Virtual exhibitions — an example
- Produced by
- University of Eastern Finland
“10 Stories from Mujejärvi” by University of Eastern Finland and art educator Miia Rosenius
In University of Eastern Finland’s pilot for the HEART project, an exhibition (both in a physical space and a virtual space) was built to display the intangible cultural heritage theme. In the exhibition a connection between tangible and intangible was made in the framework of villages and villagehood in a small village of Mujejärvi which today has only 16 residents.
The stories used in the pilot exhibition were collected in workshops where we worked with old photographs and the people from the village association. This was to bring forth the stories and later connect them in the exhibition with photography: we built our final exhibition concept around old objects, new and old photographs, and the collected stories from the villagers, thus making intangible cultural heritage aspects of villagehood not only easier to get a grasp on for the participants of the pilot but also for all of the visitors of the exhibition. We also showed through the exhibition what kind of things intangible cultural heritage consists of, especially regarding Finnish villagehood.
To build an exhibition about villagehood we first went to the village, spoke to the people there, went with their ideas all the while trusting the process and them as the true experts of their own intangible cultural heritage as that was the best way to showcase the cultural heritage aspects in a realistic way. The stories used in our pilot exhibition were collected in workshops where we worked with old photographs and the people from the village association to bring forth the stories. Information on the exercises we used in the pilot workshops can be found in these toolkit units: Photo exercise: Pairing old and new photos and Photo exercise: Dialogue with old photos.
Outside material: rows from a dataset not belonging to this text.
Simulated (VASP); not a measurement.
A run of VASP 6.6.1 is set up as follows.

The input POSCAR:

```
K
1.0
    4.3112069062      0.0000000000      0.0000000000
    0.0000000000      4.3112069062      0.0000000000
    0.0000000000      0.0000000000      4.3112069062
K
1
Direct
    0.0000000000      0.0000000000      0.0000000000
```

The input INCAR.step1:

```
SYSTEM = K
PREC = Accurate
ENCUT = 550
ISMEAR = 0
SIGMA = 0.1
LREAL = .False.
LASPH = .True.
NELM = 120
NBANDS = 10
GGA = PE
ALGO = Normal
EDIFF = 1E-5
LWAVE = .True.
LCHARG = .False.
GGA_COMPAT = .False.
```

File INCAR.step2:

We wanted to put together the collected material in the following way:
Old photograph + Intangible heritage -related story from workshop discussions + New photograph from present day + Object connected to the intangible cultural heritage element.
For example, we had an old photo of mowing hay with a horse, a new photo of beautiful flower meadows from a window of an old blacksmith’s forge and as an object connected to these photos we had an old and rusty scythe blade from the forge. These three things were chosen to portray intangible cultural heritage because they portray the persistence of traditions and the transferring of them as both skills and stories alike. The blacksmith's skill, forging scythes, is a heritage and expertise that is always passed down to the next generations along with haymaking. Beautiful flower meadows were regularly scythed and the mowing skills in general were always passed on. The significance of these skills for traditional landscapes and the importance of tradition for the inheritors of these skills and future generations are all things that connect the intangible and tangible in the context of cultural heritage of villages.
The old and new photographs were placed side by side with the texts and stories describing the photographs beside them. The related objects were placed near them in the physical space and viewable as an image or a 3D object in the virtual exhibition.